Deciding on the Davy proposal
Context: Credit Union investments in highly illiquid floating rate CMS perpetual bonds having accumulated losses at today’s prices of c40%.
The deal on the table means the credit union will
(a) Crystallise losses incurred to date through granting a call option to Davy at an agreed strike price which Davy at its discretion may call and sell the perpetual bonds at some time in the future – presumably when the bonds realise sufficient excess gain to fund Davy obligations under the 10 year “loss recovery” bond.
(b) Recoup these losses over ten years via a ten year zero coupon bond (the loss recovery bond). This will be funded by Davy who will initially fund at c18% of the face value of the perpetuals. It is anticipated this recovery bond will appreciate to mature at 40% of perpetual bond face value.
(c) Agree to a reduction in the perpetual bond coupon to the ECB rate or the coupon rate whichever is lower. Any excess income over the ECB rate will be for Davy who it seems will use the excess to fund its obligations under the 10 year recovery bond structure.
(d) For at least two years the credit union remains exposed to any further losses below the strike price until Davy exercise its call option and or if the bonds fall in value by more that 15% for more than 60 days permitting the credit union to set aside the call option and sell the bonds itself.
(e) Once Davy exercises the option and sells the perpetual bonds the credit union is exposed to income impairment on 40% of its holding for the remaining term, if any, of the ten year bond. Eg Davy sells in year three – credit union will not earn any income on 40% of the face value of the perpetual bond for 7 years.
On the face of it the bargain is a reasonable proposition that a credit union may consider accepting providing it obtains independent advice. It is most important it demonstrates that it took account of the full context of the proposal including legal, investment, taxation, accounting and compliance issues and risks in making its decision.
It is clear there are compliance and resultant legal issues associated with the initial sale and purchase of the perpetuals and within the structuring of the Davy proposal. However it is highly probable that a regulatory blind eye may apply as the deal is in the interest of credit unions whose boards are obligated to ensure the safety of savers funds. Recovering capital losses on investments, whilst foregoing income, is a reasonable proposition when the alternative scenario is considered.
The alternative is to sue to recover in full in the hope that the courts and or the Financial Ombudsman will rule fully in favour of the credit union. Notwithstanding the Enfield case, success is by no means certain and it would take a very confident board indeed to sue. In doing so the credit union may suffer substantial reputational damage as the full extent of its knowledge and competence in investments will be exposed in a court. It is highly likely that a court may find a credit union partially responsible – in which case the actual result could carry a far higher cost than accepting the Davy proposal. The problem is this is an uncertain outcome with inestimable costs.
The decision is either
(a) accept the proposal in the full knowledge of its risks and costs
(b) reject and sue with its uncertainty and potential for reputational damage
(c) reject, book losses now, sell the perpetual bonds when possible and move on
In the final analysis a credit union board will need to ensure it effects a robust informed decision making process through which its decision can subsequently be shown as being made in the best interests of the credit union.

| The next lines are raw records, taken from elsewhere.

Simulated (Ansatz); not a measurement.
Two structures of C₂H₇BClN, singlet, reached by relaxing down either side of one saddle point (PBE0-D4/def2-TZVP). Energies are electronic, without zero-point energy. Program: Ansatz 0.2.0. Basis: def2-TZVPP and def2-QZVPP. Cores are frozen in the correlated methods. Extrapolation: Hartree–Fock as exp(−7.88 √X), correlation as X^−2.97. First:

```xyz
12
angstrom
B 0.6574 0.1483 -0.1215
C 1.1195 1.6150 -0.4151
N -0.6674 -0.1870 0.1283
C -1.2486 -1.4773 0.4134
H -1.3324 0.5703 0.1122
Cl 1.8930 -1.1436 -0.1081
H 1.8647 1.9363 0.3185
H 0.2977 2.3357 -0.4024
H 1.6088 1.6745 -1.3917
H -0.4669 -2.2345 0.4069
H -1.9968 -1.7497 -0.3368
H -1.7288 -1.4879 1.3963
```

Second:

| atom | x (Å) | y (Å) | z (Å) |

Context: Credit Union investments in highly illiquid floating rate CMS perpetual bonds having accumulated losses at today’s prices of c40%.
The deal on the table means the credit union will
(a) Crystallise losses incurred to date through granting a call option to Davy at an agreed strike price which Davy at its discretion may call and sell the perpetual bonds at some time in the future – presumably when the bonds realise sufficient excess gain to fund Davy obligations under the 10 year “loss recovery” bond.
(b) Recoup these losses over ten years via a ten year zero coupon bond (the loss recovery bond). This will be funded by Davy who will initially fund at c18% of the face value of the perpetuals. It is anticipated this recovery bond will appreciate to mature at 40% of perpetual bond face value.
(c) Agree to a reduction in the perpetual bond coupon to the ECB rate or the coupon rate whichever is lower. Any excess income over the ECB rate will be for Davy who it seems will use the excess to fund its obligations under the 10 year recovery bond structure.
(d) For at least two years the credit union remains exposed to any further losses below the strike price until Davy exercise its call option and or if the bonds fall in value by more that 15% for more than 60 days permitting the credit union to set aside the call option and sell the bonds itself.
(e) Once Davy exercises the option and sells the perpetual bonds the credit union is exposed to income impairment on 40% of its holding for the remaining term, if any, of the ten year bond. Eg Davy sells in year three – credit union will not earn any income on 40% of the face value of the perpetual bond for 7 years.
On the face of it the bargain is a reasonable proposition that a credit union may consider accepting providing it obtains independent advice. It is most important it demonstrates that it took account of the full context of the proposal including legal, investment, taxation, accounting and compliance issues and risks in making its decision.
It is clear there are compliance and resultant legal issues associated with the initial sale and purchase of the perpetuals and within the structuring of the Davy proposal. However it is highly probable that a regulatory blind eye may apply as the deal is in the interest of credit unions whose boards are obligated to ensure the safety of savers funds. Recovering capital losses on investments, whilst foregoing income, is a reasonable proposition when the alternative scenario is considered.
The alternative is to sue to recover in full in the hope that the courts and or the Financial Ombudsman will rule fully in favour of the credit union. Notwithstanding the Enfield case, success is by no means certain and it would take a very confident board indeed to sue. In doing so the credit union may suffer substantial reputational damage as the full extent of its knowledge and competence in investments will be exposed in a court. It is highly likely that a court may find a credit union partially responsible – in which case the actual result could carry a far higher cost than accepting the Davy proposal. The problem is this is an uncertain outcome with inestimable costs.
The decision is either
(a) accept the proposal in the full knowledge of its risks and costs
(b) reject and sue with its uncertainty and potential for reputational damage
(c) reject, book losses now, sell the perpetual bonds when possible and move on
In the final analysis a credit union board will need to ensure it effects a robust informed decision making process through which its decision can subsequently be shown as being made in the best interests of the credit union.
Many consider that perpetual bonds should never have been sold to or bought by credit unions. They remain innappropriate investments and are no longer permitted under regulatory guidance notes. If it was wrong to sell them, it was also wrong to buy them. Who may have been more wrong than the other is not the issue. What matters now is the commercial reality is dealt with in which case option (a) is the only reasonable way forward.